It was the parting ratio shot heard around the world, aimed at the breast pocket of designers everywhere, when his Honour Judge Birss QC offered perhaps the most stinging barb of all: Your tablet computer is just not as cool …

Covering well traversed ground for IP Whiteboard, we re-join Apple and Samsung in their ongoing, world-wide stoush over the intellectual property rights in their tablet computer offerings.  In the blue corner, Apple’s market-leading iPad; in the red corner, Samsung’s Galaxy Tab (versions 7.7, 8.9 and 10.1).

To date, the parties had largely disputed utility patents that focused on functionality or manufacturing techniques, but this particular case between Samsung Electronics (UK) Limited and Apple Inc was about the visual design of the tablets themselves. 

Apple submitted to the court that there were seven main groups of features where the Samsung offerings infringed Apple’s design, including "a rectangular, biaxially symmetrical slab with four evenly, slightly rounded corners", and "overall, a design of extreme simplicity…".

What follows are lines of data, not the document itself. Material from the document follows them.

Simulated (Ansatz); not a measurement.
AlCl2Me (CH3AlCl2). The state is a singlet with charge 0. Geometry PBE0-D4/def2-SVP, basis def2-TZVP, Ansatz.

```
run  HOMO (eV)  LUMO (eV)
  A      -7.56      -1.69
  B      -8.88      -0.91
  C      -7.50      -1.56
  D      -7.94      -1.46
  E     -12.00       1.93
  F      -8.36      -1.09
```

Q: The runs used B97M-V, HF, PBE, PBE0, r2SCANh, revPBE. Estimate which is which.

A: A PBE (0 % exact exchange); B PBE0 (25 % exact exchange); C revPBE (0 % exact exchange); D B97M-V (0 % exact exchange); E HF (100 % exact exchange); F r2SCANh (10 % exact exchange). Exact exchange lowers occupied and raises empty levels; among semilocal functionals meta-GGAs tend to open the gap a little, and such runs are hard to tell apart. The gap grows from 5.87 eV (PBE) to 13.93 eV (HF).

The challenge for the Court was threefold.  First, reconcile the iPad with the prior art base for tablets.  Second, consider to what extent the design elements were driven by function, or necessity, rather than creativity.  Finally, the Court would need to compare the iPad with the Galaxy devices to determine if Samsung’s offerings "… produced on the informed user a different overall impression".  

The Court made the point that the very portable, lightweight nature of these tablets undercuts much of the design process, and both products could be clearly seen as part of the "family … of its kindred prior art base".  But as it turns out, the Court concluded that the vast bulk of the iPad’s features are a by-product of design choices, rather than being dictated by function.

Further, the Court found that, for the most part, Samsung’s Galaxy Tabs were similar in each of the 7 areas – variously describing the features as "virtually identical", "trivial (difference)", and "… very, very similar".  What separated the products in the end was the thinness of the Galaxy Tabs, and the detailing on the back of the device – nuances that the Court considered would not be lost on the "informed user".

Samsung would have been very happy with this result, and all the parties would have marched off to prepare for their next engagement (or possibly the appeal to this one…), but the Court was not done. 

In a cruel, Pyrrhic-like closing, the Court stated that Samsung’s products "do not have the same understated and extreme simplicity which is possessed by the Apple design.  They are not as cool".  Thus: "The overall impression produced is different". 

You could not buy publicity like that.  Just goes to show – you can win the legal battle, but lose the marketing war.